Even if the story lines tend toward the cheesy—Sue Ellen (Linda Gray) is back too and apparently about to launch a campaign for Texas governor—Cidre understands that characters this iconic don’t need fussy reinvention; they need to be let loose. It’s as if the Ewings weren’t fictional at all and just kept carrying on after the original show ran its course. Of the veteran actors, Hagman clearly seems to be having the hammiest time—his unruly old-man eyebrows are so perversely theatrical that they deserve their own category at the Emmys—but the actor deftly keeps his performance from turning into a joke. Midway through the third episode, when Ken Kercheval waddles onto the screen as Cliff Barnes, back in Dallas possibly to conspire with Bobby or Sue Ellen against J.R., Hagman’s eyes lock onto his old rival’s, and several generations’ worth of enmity and bitterness pour forth. The phrase “grumpy old men” doesn’t even describe the half of it.

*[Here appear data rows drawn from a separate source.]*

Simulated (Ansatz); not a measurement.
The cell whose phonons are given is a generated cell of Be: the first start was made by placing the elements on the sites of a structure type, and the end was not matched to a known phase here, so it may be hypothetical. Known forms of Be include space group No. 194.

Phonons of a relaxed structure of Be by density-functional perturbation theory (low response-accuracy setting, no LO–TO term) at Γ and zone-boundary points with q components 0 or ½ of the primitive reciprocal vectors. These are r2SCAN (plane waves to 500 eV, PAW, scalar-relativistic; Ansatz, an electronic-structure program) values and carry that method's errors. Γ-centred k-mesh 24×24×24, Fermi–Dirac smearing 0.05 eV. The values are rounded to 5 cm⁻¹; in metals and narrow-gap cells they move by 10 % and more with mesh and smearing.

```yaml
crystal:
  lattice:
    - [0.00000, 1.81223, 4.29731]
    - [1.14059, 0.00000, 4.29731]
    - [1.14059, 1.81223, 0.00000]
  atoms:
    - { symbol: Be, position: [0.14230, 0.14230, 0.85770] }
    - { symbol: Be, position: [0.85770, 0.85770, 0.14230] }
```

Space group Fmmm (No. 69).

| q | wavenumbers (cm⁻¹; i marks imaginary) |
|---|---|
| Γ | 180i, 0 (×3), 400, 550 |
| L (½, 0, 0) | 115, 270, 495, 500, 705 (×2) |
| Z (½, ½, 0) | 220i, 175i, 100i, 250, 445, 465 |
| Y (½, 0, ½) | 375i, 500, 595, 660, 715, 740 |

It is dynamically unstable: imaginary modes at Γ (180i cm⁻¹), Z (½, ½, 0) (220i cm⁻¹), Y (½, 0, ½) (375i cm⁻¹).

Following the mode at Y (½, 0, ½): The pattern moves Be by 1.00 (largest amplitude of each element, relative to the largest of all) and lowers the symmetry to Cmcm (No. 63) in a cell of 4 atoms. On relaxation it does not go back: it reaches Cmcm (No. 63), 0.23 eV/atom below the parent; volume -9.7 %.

Make no mistake, though: this Dallas isn’t drowning in nostalgia. The show has a wit, a grit, and an imagination that feels entirely modern. Much of this has to do with the decision by the producers to film the entire run of the season in Big D, unlike the mostly Hollywood-shot original (see “Shoot J.R. Here”). Among other recognizable locations, we visit the downtown bar the Cedars Social, AT&T Plaza, and even one of Jerry Jones’s luxury suites at Cowboys Stadium. (Jones turns up for a cameo, introducing J.R. to the crowd on the stadium’s 2,100-inch HD video screen.) A family that always seemed so emblematic of a bigger-shinier-slicker Dallas now looks like it really is a part of the city’s social fabric.
The scripts for the new show, too, have a verisimilitude that I’m not sure the original series ever approached. As John Ross engineers an elaborate scheme to claim Southfork as his own, the characters toss off oil-and-gas industry terms like “fracking” and “renewable energy” and “methane extraction” with unassuming ease. Perhaps most critical to the show’s success is the house-on-fire performance of Henderson, a Dallas- born actor best known until now for a season-long arc on Desperate Housewives . Combining a peacock strut with an assassin’s cold stare—and just a hint of pretty-boy fragility—the performer tips his cowboy hat to the spirit of J.R. but also defiantly refuses to stand in anyone’s shadow.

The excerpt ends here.